BRIEF DESCRIPTION OF THE DRAWINGS

FIG. 1 is a diagrammatic cross sectional view of a multi-mode carburizing furnace of an embodiment according to the present invention.

FIG. 2 is a diagrammatic cross sectional view of a single mode carburizing furnace of another embodiment according to the present invention.

FIG. 3 is a graph showing a relationship between temperatures and microwave irradiation time using the apparatus shown in FIG. 2, wherein SCM415 was heated in a strong magnetic field in the absence of a susceptor.

FIG. 4 is a graph showing a relationship between a grain size of ultra fine crystal ferrite steel and hardness.

FIG. 5 is a diagrammatic view of the apparatus shown in FIG. 2, showing a status of a sample setting in the apparatus.

EXPLANATION OF REFERENCE NUMERALS

100; a microwave irradiating furnace, 101; a pipe for supplying atmospheric gas, 102; a pipe for supplying quenching gas, 103; a fan for dispersing microwave, 104; susceptor, 105; a rod for manipulation, 106; a nozzle for spraying the quenching medium, 107; a window for temperature measuring, 108; a quenching chamber, 109; a gate, 150; a sample, 200; a container, 201; a pipe for supplying the atmospheric gas, 202; a pipe for supplying the gas quenching medium, 203; a pipe for supplying liquid quenching medium, 204; a window, 205; a quenching chamber, 206; a gate, 208; specimen, 210; a specimen holder, 212; a susceptor with carbon source.
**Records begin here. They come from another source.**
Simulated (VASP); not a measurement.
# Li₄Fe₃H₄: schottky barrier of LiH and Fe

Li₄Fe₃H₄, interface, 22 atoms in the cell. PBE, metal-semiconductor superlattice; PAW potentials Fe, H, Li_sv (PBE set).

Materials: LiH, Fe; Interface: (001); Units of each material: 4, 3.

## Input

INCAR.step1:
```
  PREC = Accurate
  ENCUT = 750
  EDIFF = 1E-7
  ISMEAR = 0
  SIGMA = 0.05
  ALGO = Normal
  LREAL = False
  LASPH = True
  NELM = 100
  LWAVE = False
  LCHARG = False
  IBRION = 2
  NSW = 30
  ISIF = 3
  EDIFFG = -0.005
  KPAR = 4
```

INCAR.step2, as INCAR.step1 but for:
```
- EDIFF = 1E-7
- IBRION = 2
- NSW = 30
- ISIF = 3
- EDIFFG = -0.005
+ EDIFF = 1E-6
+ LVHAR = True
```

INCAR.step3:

DETAILED DESCRIPTION OF THE PREFERRED EMBODIMENTS

The carburizing furnace of the present invention has a very simple structure and is free from electrodes for generating plasma in the furnace. Generation of plasma is done by chemical reaction and excitation of gas under irradiation of microwaves. In the present invention, the microwave should preferably have a frequency of 300 MHZ to 300 GHZ. In using the microwave, it is possible to carry out plasma generation on the sample and heat treatment simultaneously. In using high frequency waves, generation of plasma (glow discharge) on the sample and heat treatment are carried out separately.

According to embodiments of the present invention, there are provided the carburizing furnace that uses the microwave and capable of carrying out under the atmospheric pressure and the method of carburization of the steel material that can be carried out substantially under a normal pressure.

Since the conventional microwave irradiation apparatuses were not designed for carburization, they are not provided with a rapid quenching mechanism, which is necessary for carburizing and annealing treatment. The carburizing apparatus of the present invention is provided with a rapid quenching mechanism for annealing treatment. According to the carburizing furnace and carburizing method of the present invention, it is possible to drastically shorten the treating time, compared to the conventional method. Further, it is possible to conduct carburization, while preventing a temperature rise of the specimen to be treated, due to selective heating, which is peculiar to the microwave heating. Accordingly, it is possible to perform carburizing treatment without a change of the crystalline structure of ultra fine crystalline structure materials, which has a strong structure change with respect to temperature change.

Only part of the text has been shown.